The RBI's displeasure was conveyed to bankers at a closed door meeting.

This is the first time the apex bank has come down heavily on the commission that is being dished out by the PDs.

The central bank which had called for the meeting to request banks to invest money in the four year paper to be put on sale on October 7 was flatly told by the banks that they cannot invest in the security in the primary market as the price is very high.

At present, the yields on a zero coupon security with the same maturity are trading at 14 per cent, while the banks are being asked to put their money at 13.72 per cent yields.

 

The central bank officials told the bankers that it is very surprising that the securities are trading at a discount on the very first day after the sale.

When one of the bankers present at the meeting said that with the commission being passed on to them by the primary dealers, it has become possible to pick up the paper at much lower prices, the central bank officials squarely blamed the doling out of commissions by the primary dealers as the reason for the prices ruling at a discount. Some of the bankers requested the central bank to introduce guidelines to keep the commission system in check.

The central bank officials declined to do so because according to them in a deregulated environment it is not possible to clamp rules.

In the previous auctions of gilts, the PDs which pick the paper at a discount of Re 1 passed on the commission to the banks which have routed their bids through them.

This has led to different quotes of the same security the next day.

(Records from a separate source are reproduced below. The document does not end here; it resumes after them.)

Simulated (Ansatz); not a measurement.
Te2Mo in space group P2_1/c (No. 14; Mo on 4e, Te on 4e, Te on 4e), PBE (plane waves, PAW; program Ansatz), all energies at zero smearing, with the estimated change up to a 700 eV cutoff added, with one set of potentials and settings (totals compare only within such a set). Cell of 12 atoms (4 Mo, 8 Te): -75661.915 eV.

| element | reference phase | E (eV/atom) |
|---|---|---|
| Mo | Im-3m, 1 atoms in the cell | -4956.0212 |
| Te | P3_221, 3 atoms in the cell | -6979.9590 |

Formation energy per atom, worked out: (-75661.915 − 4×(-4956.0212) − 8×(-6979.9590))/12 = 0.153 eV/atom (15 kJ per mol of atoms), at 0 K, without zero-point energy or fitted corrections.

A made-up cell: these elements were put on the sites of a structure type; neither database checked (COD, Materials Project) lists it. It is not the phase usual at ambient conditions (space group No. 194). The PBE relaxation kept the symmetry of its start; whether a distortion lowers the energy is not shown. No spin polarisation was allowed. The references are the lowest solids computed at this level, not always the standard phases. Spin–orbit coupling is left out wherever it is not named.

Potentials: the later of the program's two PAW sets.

The latest security, a six-year paper which was auctioned at 13.82 per cent, was trading at a discount of 50 paise from the next day itself.

According to sources, the banks which were getting a commission of 50 paise still kept away from investing in the paper.

Not only this, the primary dealers were quoting different prices for different banks.

A north-based primary dealer passed on a large quantum of the security to its parent bank, while a Mumbai-based bank too, did a ditto, a source said.